Needless to say, Pakistan and its jihadist proxies hardly bother about elections as a serious concern because the penetration of separatist and extremist elements in all the mainstream institutions of the state, including politics, is complete.
After elections, the people coming to power from the mainstream political powers have strong ties with Pakistan. One can imagine how easy it can be for terrorist groups to operate when terror convicts and separatists like Engineer Rashid get elected to parliament. Earlier, during the rule of J&K regional parties like the National Conference and the People’s Democratic Party, separatist and extremist entities like Jamaat-e-Islami and Hurriyat made deep inroads in academia, administration, judiciary and legal fraternity, police, intelligence, media, banking and financial institutions, students and workers’ unions, civil society, business, religious clergy, politics, and non-profit charities.
Nevertheless, disrupting elections always makes up for scary optics in front of Western media, intellectuals, international organisations, and NGO watchdogs, who are obsessed with the Western model of electoral democracy, which ultimately serves Pakistan’s purpose.
Finally, terrorist cadres have cultivated a strong support system in the Jammu region. Some senior generals argue that Jaish and Lashkar have activated their 20-year-old network in the Jammu region. Such assessments sound more like a nice plot for a Bollywood thriller. Closer scrutiny of the facts on the ground reveals a different picture. Over the last decade and a-half, during the rule of regional parties in Kashmir, a separatist-extremist nexus, under the directions of Pakistan and with the active support of the ruling elites in J&K, which includes politics and bureaucracy, settled a large number of Kashmiri residents with separatist and Islamist leanings in the Jammu region.
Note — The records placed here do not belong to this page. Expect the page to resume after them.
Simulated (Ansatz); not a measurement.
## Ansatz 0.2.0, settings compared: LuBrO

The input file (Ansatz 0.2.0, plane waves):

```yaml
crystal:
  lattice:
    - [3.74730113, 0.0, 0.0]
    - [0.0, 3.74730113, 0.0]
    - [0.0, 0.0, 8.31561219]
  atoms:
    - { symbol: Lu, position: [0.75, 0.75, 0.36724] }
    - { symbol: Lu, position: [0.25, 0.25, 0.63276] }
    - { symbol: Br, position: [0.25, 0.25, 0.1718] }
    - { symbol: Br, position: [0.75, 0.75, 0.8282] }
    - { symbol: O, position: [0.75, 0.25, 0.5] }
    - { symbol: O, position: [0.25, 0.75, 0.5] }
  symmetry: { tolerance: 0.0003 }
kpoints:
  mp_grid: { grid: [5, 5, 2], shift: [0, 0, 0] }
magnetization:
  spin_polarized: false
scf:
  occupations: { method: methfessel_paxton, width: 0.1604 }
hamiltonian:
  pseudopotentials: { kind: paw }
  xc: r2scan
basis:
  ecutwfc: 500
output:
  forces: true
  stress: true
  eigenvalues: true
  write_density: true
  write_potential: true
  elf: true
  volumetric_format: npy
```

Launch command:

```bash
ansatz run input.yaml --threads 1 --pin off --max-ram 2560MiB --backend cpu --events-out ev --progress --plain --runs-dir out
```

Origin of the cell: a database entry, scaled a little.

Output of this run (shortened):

One can find new Muslim settlements in Channi, Sidra, Bhatindi, and several other areas of Jammu. These settlements are virtually cordoned off Jammu, a strategic city, hardly 12 km from the international border. Such projects always had hidden anti-India motives. Today, when foreign terrorists cross into India in the Jammu region, they have a robust support system of sympathisers to recruit OGWs and local coordinators.
Conclusion
Emboldened with jihadist fervour, Pakistan is always innovating and improvising to sustain and intensify terrorism in Kashmir. This pattern can be seen over the last 35 years of militancy in Kashmir. In the early 1980s, Pakistan supported Kashmiri terrorist groups like the Jammu and Kashmir Liberation Front and encouraged Jamaat-e-Islami to strengthen its roots in society. After 1990, when militancy gained ground and Jamaat became strong, Pakistan created Jamaat-supported Islamist terror groups like Hizbul Mujahiddin to counter relatively moderate and secular groups like the Jammu Kashmir Liberation Front (JKLF) according primacy to Kashmiri identity and its independence instead of accession to Pakistan.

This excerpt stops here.